Is fragmentation on a VMFS-3 / VMFS-5 a concern? Can a VMFS volume be defragmented?


Environment

VMware ESXi 3.5.x Embedded
VMware ESX 4.1.x
VMware ESX Server 3.0.x
VMware vSphere ESXi 5.1
VMware ESX 4.0.x
VMware ESXi 4.0.x Embedded
VMware vSphere ESXi 5.5
VMware ESX Server 2.5.x
VMware ESXi 4.0.x Installable
VMware ESXi 4.1.x Installable
VMware vSphere ESXi 5.0
VMware ESXi 4.1.x Embedded
VMware ESX Server 3.5.x

Resolution

Fragmentation is when blocks belonging to a file are scattered over the volume in a non-contiguous way, thus increasing disk seek and rotational latency.

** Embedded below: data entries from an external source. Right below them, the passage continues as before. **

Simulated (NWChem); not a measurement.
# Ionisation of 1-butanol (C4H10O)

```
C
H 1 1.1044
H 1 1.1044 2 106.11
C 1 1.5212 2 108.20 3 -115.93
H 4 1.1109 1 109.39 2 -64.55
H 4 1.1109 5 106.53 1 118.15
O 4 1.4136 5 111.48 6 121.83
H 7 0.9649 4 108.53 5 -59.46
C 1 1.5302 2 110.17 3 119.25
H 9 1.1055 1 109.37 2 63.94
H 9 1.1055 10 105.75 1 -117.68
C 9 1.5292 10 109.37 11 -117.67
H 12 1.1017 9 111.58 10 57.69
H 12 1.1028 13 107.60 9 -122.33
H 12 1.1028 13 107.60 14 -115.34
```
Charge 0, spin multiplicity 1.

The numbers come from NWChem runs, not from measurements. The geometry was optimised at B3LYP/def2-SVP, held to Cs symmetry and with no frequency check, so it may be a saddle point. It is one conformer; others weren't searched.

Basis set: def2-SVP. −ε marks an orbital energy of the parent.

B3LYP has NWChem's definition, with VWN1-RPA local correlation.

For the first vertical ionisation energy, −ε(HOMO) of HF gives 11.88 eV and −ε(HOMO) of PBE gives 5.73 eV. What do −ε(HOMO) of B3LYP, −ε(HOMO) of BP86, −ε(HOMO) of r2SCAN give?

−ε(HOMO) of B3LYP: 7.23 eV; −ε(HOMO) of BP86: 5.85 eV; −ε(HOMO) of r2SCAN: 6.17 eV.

A VMFS volume cannot be defragmented, but fragmentation is not relevant to VMFS performance for the following reasons:

  • Fragmentation causes performance degradation when I/O request from application spans multiple blocks and these blocks are discontiguous. The VMFS block size is so large that most of the I/O requests do not straddle block boundaries. Even if blocks are discontiguous, I/O requests execute to locally contiguous regions.
     
  • Virtual Disks are very large files. When a gap occurs, the gap is also large. Performance latency is most acute when the drive head(s) need to perform multiple seeks to assemble a file. In the case of a single gap, or very few gaps, between large sections, the seek time increase is negligible. This is especially true of pre-allocated (Thick provisioned) disks.
     
  • Disk arrays have huge caches, and most writes are absorbed there. It is very difficult for fragmentation to have a noticeable impact when it comes to SAN devices. Local storage may see more impact from fragmentation, because these disk caches are much smaller.
     
  • Sequential virtual machine streams become random on disk arrays as it is servicing I/O requests from multiple virtual machines on different hosts. That is, a virtual machine workload is highly concurrent due to many virtual machines running on the same datastore from the same host or from multiple hosts. Higher performance can be achieved by localizing the global storage working set (or hot blocks) on a given datastore, instead of co-locating the hot and cold blocks for a particular file.
Definitions
 
Hot block – A block of data that undergoes many changes. Areas a database write to are hot.
Cold block – A block that is mostly static. After the operation system is installed, these files change rarely if ever.
 
You can also use V-locity: Virtual Platform Optimizer for defragmentation of Windows guest virtual machines.